Partners in the European Commission’s Horizon 2020 Green Vehicle Initiative project ‘HDGAS’ – a project that aims to develop, demonstrate and optimize advanced powertrain concepts for dual-fuel and pure natural gas powered heavy duty vehicles, have been announced. Partners derive from Sweden, Finland, United Kingdom, The Netherlands, Germany, Austria, Italy and Spain and include OEMs Daimler, Iveco, MAN and Volvo.
Long haul trucks are an essential element of the transportation mix of modern, industrialized society. The primary objectives of HDGAS are to deliver improved fuel efficiency and reduced greenhouse gas emissions for this sector whilst also meeting current Euro VI emissions standards. It aims to develop technologies to address this need whilst also meeting or exceeding the latest Euro VI regulated emissions standards, as well as achieving in-use compliance under real-world driving conditions and CO2 or greenhouse gas emissions reduction.
The developed components and technologies will be integrated into three demonstration vehicles that are representative for long haul heavy duty vehicles in the 40 ton range. The demonstration vehicles will:
- comply with the Euro VI emission regulations;
- meet at minimum 10% CO2 reduction compared to state of the art technology;
- show a range before fueling of at least 800 km on natural gas;
- be competitive in terms of performance, engine life, cost of ownership, safety and comport to 2013 best in class vehicles.
Ricardo is one of 19 collaborating EU commercial and academic partners on the HDGAS project. Particular areas of focus for the company will be the development of engine and aftertreatment systems that offer the prospect of delivering real driving emissions well below Euro VI limits for heavy duty vehicles. Specifically, the aim of the new systems is to demonstrate improvements in the region of ten percent in torque, power, fuel efficiency and GHG emissions reduction. Through extensive use of simulation methods, Ricardo aims to create a heavy duty natural gas version of its direct injection combustion system that has already been used to great effect in ultra-clean gasoline engines. Technologies that will be investigated in this endeavour include a conceptual study of liquid natural gas direct injection and the application of high energy ignition system based on corona discharge.

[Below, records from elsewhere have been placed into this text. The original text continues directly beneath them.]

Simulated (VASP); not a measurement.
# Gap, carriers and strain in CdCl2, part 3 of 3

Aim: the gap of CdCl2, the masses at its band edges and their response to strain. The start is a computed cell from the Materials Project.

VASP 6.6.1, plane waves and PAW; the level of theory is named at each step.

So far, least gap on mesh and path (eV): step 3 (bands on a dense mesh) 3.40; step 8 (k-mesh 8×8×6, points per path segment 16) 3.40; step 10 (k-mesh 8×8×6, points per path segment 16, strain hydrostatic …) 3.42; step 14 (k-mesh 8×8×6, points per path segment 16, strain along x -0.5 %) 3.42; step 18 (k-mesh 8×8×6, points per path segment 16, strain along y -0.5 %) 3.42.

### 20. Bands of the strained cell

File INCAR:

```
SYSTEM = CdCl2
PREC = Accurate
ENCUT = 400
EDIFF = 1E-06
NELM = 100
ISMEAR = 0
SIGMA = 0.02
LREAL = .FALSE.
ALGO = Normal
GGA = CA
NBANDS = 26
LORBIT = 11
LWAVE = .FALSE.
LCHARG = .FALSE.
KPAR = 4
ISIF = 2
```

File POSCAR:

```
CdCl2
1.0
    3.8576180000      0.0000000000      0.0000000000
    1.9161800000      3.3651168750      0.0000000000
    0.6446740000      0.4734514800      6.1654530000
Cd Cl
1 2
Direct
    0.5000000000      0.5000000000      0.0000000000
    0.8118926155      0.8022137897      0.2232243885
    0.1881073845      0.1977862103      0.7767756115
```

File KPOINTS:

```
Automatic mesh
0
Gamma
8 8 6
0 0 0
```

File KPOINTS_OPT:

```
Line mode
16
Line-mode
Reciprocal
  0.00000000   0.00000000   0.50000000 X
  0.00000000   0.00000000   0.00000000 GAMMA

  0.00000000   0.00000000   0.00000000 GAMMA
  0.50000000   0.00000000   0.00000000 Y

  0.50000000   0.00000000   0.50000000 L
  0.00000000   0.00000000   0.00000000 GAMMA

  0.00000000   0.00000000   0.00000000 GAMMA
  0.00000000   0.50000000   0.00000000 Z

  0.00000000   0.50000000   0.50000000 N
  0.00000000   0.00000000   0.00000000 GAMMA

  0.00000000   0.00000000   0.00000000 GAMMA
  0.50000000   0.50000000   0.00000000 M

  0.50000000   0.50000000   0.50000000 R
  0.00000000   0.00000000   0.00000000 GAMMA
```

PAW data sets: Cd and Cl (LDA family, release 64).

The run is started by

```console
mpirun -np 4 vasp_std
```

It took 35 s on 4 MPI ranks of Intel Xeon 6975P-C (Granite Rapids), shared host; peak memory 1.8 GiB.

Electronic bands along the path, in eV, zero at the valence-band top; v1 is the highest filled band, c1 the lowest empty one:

Advanced dual-fuel and pure natural gas aftertreatment specification, development and testing is also a critical part the work of the HDGAS project, and an area where Ricardo will lead several partners of the consortium. This work will aim to provide important knowledge around the challenge of controlling tailpipe methane emissions and the impact of natural gas on some of the conventional aftertreatment technologies that might be applied, such as the risk of methane poisoning of SCR catalysts. Having specified the system requirements based on simulation and analysis, this information will be used as the basis for rig testing and development followed by incorporation of the technology on the four new heavy duty natural gas powertrains developed within the project. These will include the Ricardo lean burn direct injection engine and the three other engines being developed by the partners on the project. Ricardo will then complete a Euro VI calibration of the aftertreatment system on the lean burn engine.
“For future heavy commercial vehicles, reducing greenhouse gas emissions is a critical priority,” commented Dr Andrew Noble, Ricardo head of heavy duty engines. “A promising route towards this goal is the more widespread use of natural gas as an alternative to conventional liquid fossil fuels such as diesel. However, the adoption of natural gas power for commercial vehicles faces several technical challenges which are being addressed by the HDGAS project. Ricardo is very pleased to be a partner in HDGAS, contributing innovative technologies in collaboration with the other partners. We look forward to working towards the goal of demonstrating efficient lean burn engines and aftertreatment systems for all the candidate mono- and dual-fuel natural gas engine types.”